NBN Chief lays blame on gamers for high internet congestion

NBN Chief lays blame on gamers for high internet congestion
Photo: Olichel, Pixabay

Online video gamers have been identified by the chief of the National Broadband Network as a big cause of congestion on the NBN’s fixed wireless network.

NBN Co is currently “evaluating” a proposal to slow down or limit download for users at peak times in order to overcome the congestion issues.

At a parliamentary session in Sydney, Bill Morrow, the NBN Co chief executive, said that “gamers predominately” would be the group of heavy users affected by a proposed fair use policy. He said that gaming was a “high bandwidth requirement” that was a “steady streaming process”.

This new comes after Mr Morrow said in late April that the Government was to blame for slow NBN speeds.

After continued questioning, Mr Morrow said that the NBN Co did not have information on the usage of its end users that would identify them as gamers but referred to them as having a “familiarity” with gaming.

Stephen Jones, the regional communications spokesperson for Labor, brought up the issue again and made the suggestion that Mr Morrow had identified gamers as a “problem”. During the exchange, Mr Morrow said that Mr Jones had put words in his mouth.

Mr Morrow said all he had done was identify “super users” and asked if something should be done to “groom those down”. He said it was “a consideration”, nothing more.

In 2016, the Australian Communications and Media Authority found that the major increases in data traffic in Australia were being driven by the downloading of video content.
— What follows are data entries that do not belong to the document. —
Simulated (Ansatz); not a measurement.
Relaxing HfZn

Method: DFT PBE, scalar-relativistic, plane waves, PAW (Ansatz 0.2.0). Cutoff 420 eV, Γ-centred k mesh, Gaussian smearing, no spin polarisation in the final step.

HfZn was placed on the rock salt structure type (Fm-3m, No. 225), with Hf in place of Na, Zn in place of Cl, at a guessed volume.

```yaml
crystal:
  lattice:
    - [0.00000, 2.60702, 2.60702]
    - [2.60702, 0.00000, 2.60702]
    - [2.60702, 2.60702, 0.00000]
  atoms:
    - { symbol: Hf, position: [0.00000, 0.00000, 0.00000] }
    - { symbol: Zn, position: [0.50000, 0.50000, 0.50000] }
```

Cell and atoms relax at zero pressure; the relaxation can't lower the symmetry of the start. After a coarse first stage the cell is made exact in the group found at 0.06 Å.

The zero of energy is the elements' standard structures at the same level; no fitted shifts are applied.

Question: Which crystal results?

There is already a fair use policy that applies for NBN satellite customers that limits their peak-hour data to no more than 75 gigabytes over any 4 week period. NBN Co also revealed in May that it was forced to cancel plans for a 100 Mbps plan for fixed wireless because of excessive cost.

Mr Jones stated that it was “extraordinary” that the NBN Co did not properly estimate consumption patterns or the growth that would continue. He said that the only conclusion that could be reached was there would be “data rationing” as part of the “wireless footprint”.